Again, consistent with intentions of the mathematics standards, NRC standards offered a vision of science education for all students, including what they should know, understand, and be able to do within particular K-12 grade intervals. In addition to physical, life, earth, and space science concepts, the content standards addressed science as inquiry, unifying concepts and processes (such as systems and the nature of models), science and technology, science in personal and social perspectives, and the history and nature of science. Furthermore, the document takes a systemic perspective, including standards that address science teaching,
BOX 2–2 Basic Principles and Features of National Science Educa tion Standards
Purpose (p. 17):
Define scientific literacy
Provide guidance for teachers and other science educators
Teaching Standards (Chapter 3)
Assessment Standards (Chapter 5)
Professional Development Standards (Chapter 4)

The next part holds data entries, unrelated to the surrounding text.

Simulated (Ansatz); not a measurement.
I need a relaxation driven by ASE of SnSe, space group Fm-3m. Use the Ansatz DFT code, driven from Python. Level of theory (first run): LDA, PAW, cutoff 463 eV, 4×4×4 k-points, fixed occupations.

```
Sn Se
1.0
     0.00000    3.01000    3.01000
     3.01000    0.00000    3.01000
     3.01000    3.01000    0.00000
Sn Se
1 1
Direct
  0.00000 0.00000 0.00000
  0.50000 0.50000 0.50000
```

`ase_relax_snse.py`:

Clarify the responsibility of policy makers and the community
Principles (p. 19):
SOURCE: NRC, 1996.
professional development, and assessment at classroom, district, state, and national levels, as well as standards that address the necessary components of a comprehensive school science program, and policies and resources deemed necessary from all components of the education system to attain science literacy for all students (see Box 2–2).2
DEVELOPING STANDARDS FOR TECHNOLOGICAL LITERACY
In 1994, ITEA initiated the Technology for All Americans Project, funded by NSF and NASA, to promote the study of technology and attainment of technological literacy for all citizens. The project, through release of Technology for All Americans: A Rationale and Structure for the Study of Technology (ITEA, 1996), defined what a technologically literate person should know and be able to do. The document argues that technological literacy will enable all Americans to become informed decision makers and participate fully in a technological society. It also defines the processes, knowledge, and contexts that constitute the study of technology, and describes how technology should be integrated into the K-12 curriculum.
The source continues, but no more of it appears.